How to decide the optimal block size in CUDA


I am a newbie using CUDA. Can some one tell me how to set the block size? From some docs, I am implied that the block size was arbitrarily set by programmer. Is it true if I set any block size up to 768 threads? Here, 768 is the threads boundary for each of SM.

What is the tradeoff between small and large block sizes?

Thanks a lot!


A block can only have up to 512 threads, however in a grid you can have many many blocks (up to 65535 x 65535)

1.0-1.1 compute capable devices support up to 768 active threads on an SM, which means if you had 512 threads in your block you could only have 1 active block on the SM. With a 256 thread block you could have 3 active blocks per SM.
1.2-1.3 support up to 1024 active threads, but still only 512 threads per block.

Take a look at the CUDA Occupacy Calculator

The per block thread limit is 512 threads, not 768. Each block has affinity to one multiprocessor, and each multiprocessor has limited resources - it can schedule 8 block simultaneously, it can schedule 768 or 1024 threads simultaneously, it has a total of 8192 or 16384 registers and 16kb of shared memory. Usually you set the block size to try and maximise the use of those resources, and the number you choose depends largely on how resource intensive the kernel is. Nvidia provide a spreadsheet which shows how kernel resource requirements effects execution which is worth playing with - you can get it from here

the limit is 512. Usually 128-256 is a good number and is dependent on the resources used (registers and shared memory).

You want as many threads as possible to be scheduled on each multi processor (more or less 192 is a good minimum) to be able to hide latency issues when accessing registers.

There is a limit on the number of active blocks per multi gpu so you want large enough blocks to fill that minimum. On the other hand you need enough resources so if the block uses a lot of registers or shared memory there won’t be enough resources to schedule the block.

You also want the block to be a multiple of 32 (warp size) or you’ll be wasting threads, and have if possible groups of 16 thread accessing consecutive memory for coalescing.
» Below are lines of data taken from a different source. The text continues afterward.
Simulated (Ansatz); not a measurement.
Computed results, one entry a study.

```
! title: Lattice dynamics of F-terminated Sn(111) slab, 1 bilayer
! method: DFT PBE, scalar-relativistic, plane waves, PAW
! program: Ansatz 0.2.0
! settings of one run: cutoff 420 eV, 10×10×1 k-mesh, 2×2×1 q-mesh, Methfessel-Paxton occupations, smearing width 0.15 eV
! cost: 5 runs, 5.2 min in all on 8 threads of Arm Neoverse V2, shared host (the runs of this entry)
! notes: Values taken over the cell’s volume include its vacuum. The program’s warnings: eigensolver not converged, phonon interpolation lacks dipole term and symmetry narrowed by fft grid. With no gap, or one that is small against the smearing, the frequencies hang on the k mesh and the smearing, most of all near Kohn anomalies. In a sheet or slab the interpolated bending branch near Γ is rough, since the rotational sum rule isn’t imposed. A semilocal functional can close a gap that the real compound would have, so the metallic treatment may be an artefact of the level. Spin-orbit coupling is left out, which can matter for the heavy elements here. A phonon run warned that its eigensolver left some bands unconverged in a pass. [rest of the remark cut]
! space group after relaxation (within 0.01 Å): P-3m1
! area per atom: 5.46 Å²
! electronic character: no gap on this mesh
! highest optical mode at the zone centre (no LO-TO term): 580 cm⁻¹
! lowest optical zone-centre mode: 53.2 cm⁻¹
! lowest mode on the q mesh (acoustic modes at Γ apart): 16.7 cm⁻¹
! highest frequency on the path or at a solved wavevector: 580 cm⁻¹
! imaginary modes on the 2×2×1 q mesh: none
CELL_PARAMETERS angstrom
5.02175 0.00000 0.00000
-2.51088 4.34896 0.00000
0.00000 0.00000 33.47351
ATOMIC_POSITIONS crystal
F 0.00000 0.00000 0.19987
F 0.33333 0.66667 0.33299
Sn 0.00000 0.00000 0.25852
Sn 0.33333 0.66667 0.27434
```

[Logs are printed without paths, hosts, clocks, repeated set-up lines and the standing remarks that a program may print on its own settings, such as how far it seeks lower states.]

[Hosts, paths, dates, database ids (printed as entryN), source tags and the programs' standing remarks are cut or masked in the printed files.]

On the other hand you want enough blocks to schedule over all the multi processors to fully utilize the card so you don’t want the blocks too large if your problem is small

I find that for 2D problems, having blocks of 16x16 or 16x12 or at the worst 16x8 do a good job

Optimal depends on what you are doing. Generally it is more efficient to make the number of threads per block a multiple of 32, e.g. 192
But if there are good reasons to not use a multiple of 32 don’t.

The actual number is passed as part of the kernel call e.g. in the host code

for ( blah )
MyFunct<<< gridDim, blockDim >>> ( ( d_param1, d_param2 );

where earlier in the host code for a 1D grid you have something like
dim3 gridDim( TotalBlocks );
dim3 blockDim( ThreadsPerBlock ); // I usually #define ThreadsPerBlock

or for a 2D grid you might have
dim3 gridDim( 10, 20 );
dim3 blockDim( 16,32 );

(see CUDA Programming Guide, In version 2.3 its Appendix B.12. )